Page:The Northern Ḥeǧâz (1926).djvu/220

From Wikisource
Jump to navigation Jump to search
This page has been proofread, but needs to be validated.
204
THE NORTHERN ḤEǦÂZ

barley flour. The guide mentioned with delight that in that year the great areas between Ṭubejž and Ḥesma were covered with semḥ, so that every family would have a few bags of semḥ seed. From 7.30 to 7.50 our camels grazed. On the southwest appeared the cones of Abu Šnân.[1]

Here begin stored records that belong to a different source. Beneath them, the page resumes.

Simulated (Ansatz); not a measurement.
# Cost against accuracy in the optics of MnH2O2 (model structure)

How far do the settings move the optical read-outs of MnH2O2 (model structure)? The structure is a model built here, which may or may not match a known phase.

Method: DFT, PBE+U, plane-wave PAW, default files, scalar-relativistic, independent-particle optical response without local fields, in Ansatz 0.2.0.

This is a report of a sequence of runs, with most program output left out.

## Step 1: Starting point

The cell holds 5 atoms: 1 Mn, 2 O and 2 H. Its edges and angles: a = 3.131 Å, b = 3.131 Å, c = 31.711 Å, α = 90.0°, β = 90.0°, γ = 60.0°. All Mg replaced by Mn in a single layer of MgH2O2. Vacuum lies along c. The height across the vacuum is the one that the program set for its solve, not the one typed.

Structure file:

At eight o’clock we came upon fourteen small piles of stones, which had been set up as a memorial to the fact that upon this place the chief Ṭwêleʻ al-Ḫoẓri saved fourteen starving warriors. The latter had gone on a raid but had been surrounded and overpowered and were obliged to give up their arms, camels, and all their supplies, including even their clothing, and then had to return home on foot. For eight days they lived on various herbs, but on the ninth they became so weak that they could go no farther. For two nights and one day they remained in the same place, listening to the wild animals howling around them at night and in the daytime watching the birds of prey wheeling over them. Thus they awaited death. At last Allâh had pity on them and sent the chief Ṭwêleʻ, who saved them.

At 8.20, to the east, we perceived the extinct volcanic cone of Ḥebrân and nearer to us the broad ravine of Ǧemûm, which joins with the šeʻîb of ar-Râšde, which in turn merges into the valley of al-Aḫẓar. On the broad elevation of Umm Birḳa, where we found good pasturage, we remained from 9.05 to 10.50 (temperature: 39° C). Having unloaded the baggage I proceeded with the guide and Tûmân to a cone not far away, whence we drew a sketch of the surrounding district. The ascent was difficult because we had to cross fragments of lava, continually avoiding large basalt boulders.

The table mountain of Umm Birḳa, covered with basalt, is situated on the watershed of the valleys of Ǧizel and al-Aḫẓar. On the southeast Umm Birḳa is connected with Mount aṣ-Ṣbâḫ, from which ar-Riǧm ex-
  1. Ibn Hišâm, Sîra (Wüstenfeld), Vol. 1, p. 975, relates that Diḥja ibn Ḫalîfa of the Kalb tribe was sent by the Prophet Mohammed to the Byzantine Emperor. On his return he was attacked in the valley of Šinâr by al-Hunajd ibn ʻÛṣ of the Ẓulajʻ clan of the Ǧuḏâm tribe and robbed of the gifts and various wares which he was bringing from the Emperor.
    Jâḳût, op. cit., Vol. 3, p. 325, calls the valley in which Diḥja ibn Ḫalîfa was attacked Šinân and locates it in Syria. At the command of the Prophet, Zejd ibn Ḥâreṯa undertook a punitive expedition against the Ǧuḏâm, who had attacked Diḥja.—
    The valley of Šinâr or Šinân may be identical with one of the šeʻibân surrounding Mount Abu Šnân. From Syria a road led by way of Ajla to al-Medîna around this mountain through the valley of al-Ǧizel. Jâḳût’s statement that Šinân is situated in Syria is not accurate and is due either to the fact that Diḥja of the Kalb tribe hailed from Syria or that under the Moslems a part of the northern Ḥeǧâz was for several centuries politically administered from the town of Ṣoṛar at the southern end of the Dead Sea. Mount Abu Šnân is situated in the former territory of the Ǧuḏâm, which extended as far as latitude 27° 20’ N., thus tallying with the statement of Ibn Hišâm that the valley of Šinâr belonged to the Ǧuḏâm tribe.